Sunday, June 28, 2015

Which Came First? Social Programs or Minimum Wage?

     How many times have you heard that nobody can live on minimum wage?  The answer must be quite long actually. Otherwise, the wage would go up on its own.

     Before the economic downturn, very few jobs paid minimum wage in my area. You could go and get an entry level job in most places above the current minimum wage. At the time they needed people to fill jobs, and offered what they could to draw in people.

     The problem I have with minimum wage, is that it is pushed by the same people who want to expand the social safety net. That has led me to ask the question, which came first Minimum wage, or the growth of social programs?

     After looking at Wikipedia.org, it appears that Social Security was signed into law August 14, 1935. And Minimum wage was first tried in 1933, then overturned by the courts in 1935, to be reestablished in 1938.

     The real question now becomes, do social programs suppress wages to necessitate an arbitrary minimum on wages?

      If you are getting subsidies for food, housing, health insurance, daycare, communication and retirement. Then the employee does not feel compelled to ask for a higher wage to cover these necessities. Especially, if making a higher wage may result in the loss of some or all of these subsidies.

      A few months ago, there was a political meme going around about feeding your family on $29 a week. Now in reality, the $29 dollars was per person. So, if you have a family of four, you could receive the equivalent of $116 per week. That sounds suspiciously like my normal grocery bill. Granted, we do not spend a lot of money on premade or high end products. Most of the budget goes for milk, meat, produce, stock items, and a few snack items. However, $116 a week would be a substantial portion of my income if provided by someone other than my employer.

      To break that down to a forty hour week. That represents $2.90 an hour for food. Throw in $2.25 / hour for the EITC, add in housing and insurance subsidies, and you would average about $15/ hour with a minimum wage job, and I am wondering why I don’t quit my job and get a part-time job at a fast food restaurant, and have more free time at home.

     That is the problem with government subsidies, it drives down the actual living wage requirements, forcing the government to always force up the minimum wage artificially.

     The biggest problem is, that when wages hit $15 /hour minimum wage, it will still be a minimum wage, and be the new poverty level. It is a short term fix that eventually elevates the cost of living to a point where you will not be able to live on $15 / hour, then the minimum wage must be raised again. It is like a dog chasing its own tail. It may catch it, but then what?
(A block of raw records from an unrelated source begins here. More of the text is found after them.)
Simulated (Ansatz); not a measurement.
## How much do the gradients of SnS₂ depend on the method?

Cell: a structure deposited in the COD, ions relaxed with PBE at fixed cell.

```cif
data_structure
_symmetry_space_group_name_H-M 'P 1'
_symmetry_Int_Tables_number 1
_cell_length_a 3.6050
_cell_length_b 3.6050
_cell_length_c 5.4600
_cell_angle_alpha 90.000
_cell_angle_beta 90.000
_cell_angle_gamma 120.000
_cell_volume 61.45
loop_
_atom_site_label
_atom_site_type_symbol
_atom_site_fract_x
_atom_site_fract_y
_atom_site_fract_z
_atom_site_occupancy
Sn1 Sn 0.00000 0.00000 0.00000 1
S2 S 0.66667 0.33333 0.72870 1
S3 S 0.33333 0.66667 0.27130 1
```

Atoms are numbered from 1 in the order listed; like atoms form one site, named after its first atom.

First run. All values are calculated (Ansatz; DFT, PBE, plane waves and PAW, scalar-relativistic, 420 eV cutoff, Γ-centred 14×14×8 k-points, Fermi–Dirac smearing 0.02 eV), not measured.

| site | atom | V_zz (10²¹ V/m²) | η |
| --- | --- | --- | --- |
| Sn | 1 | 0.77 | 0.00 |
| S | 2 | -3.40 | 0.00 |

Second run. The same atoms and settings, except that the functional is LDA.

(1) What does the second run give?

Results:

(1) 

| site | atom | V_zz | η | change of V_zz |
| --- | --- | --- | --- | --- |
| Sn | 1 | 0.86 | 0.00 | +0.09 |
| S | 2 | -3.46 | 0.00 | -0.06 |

     There is no magic buttons that the government can push to create a balance, but that is not the goal, the goal for government is to be needed. Therefore, we will continue to chase our tail, catching it every once and a while, and ignoring until we decide it needs chasing again. It is time to reevaluate the whole system. 

Sunday, June 7, 2015

Building a Bridge to Nowhere

Building a Bridge to Nowhere

https://scontent-atl1-1.xx.fbcdn.net/hphotos-xfa1/v/t1.0-9/1607115_10152328184081093_982759433_n.jpg?oh=38a26e66666691c176950082f8814e51&oe=560295F5
     Jobs are important for an economy. However, the job must be able to self-validate itself. If a job does not fulfill a natural task dictated by need. The job just becomes a burden on the economy. No matter how good the job being performed is, or its value in terms of wages.

     The argument always comes down to if the government don’t build it who will? The answer is private interest. The picture included with the title was taken by Deborah Schaben. It is a bridge in Idaho that spans the Snake River, known as the Perrine Bridge. It was first built in 1927 with private funds. At the time of its building, it was the highest bridge in North America. And it was built to serve a need, not just to create jobs.

     Too often, government base a job’s value on the skill required to perform it or the salary paid to maintain it. And the CUT Tax will have the effect of eliminating higher end jobs in the accounting and tax law fields. However, most of these jobs can only be validated by the draconian tax code leveled by the state and federal government. They are there to fill an artificial need. The need to protect citizens and organization from the punitive tax levels of the governments.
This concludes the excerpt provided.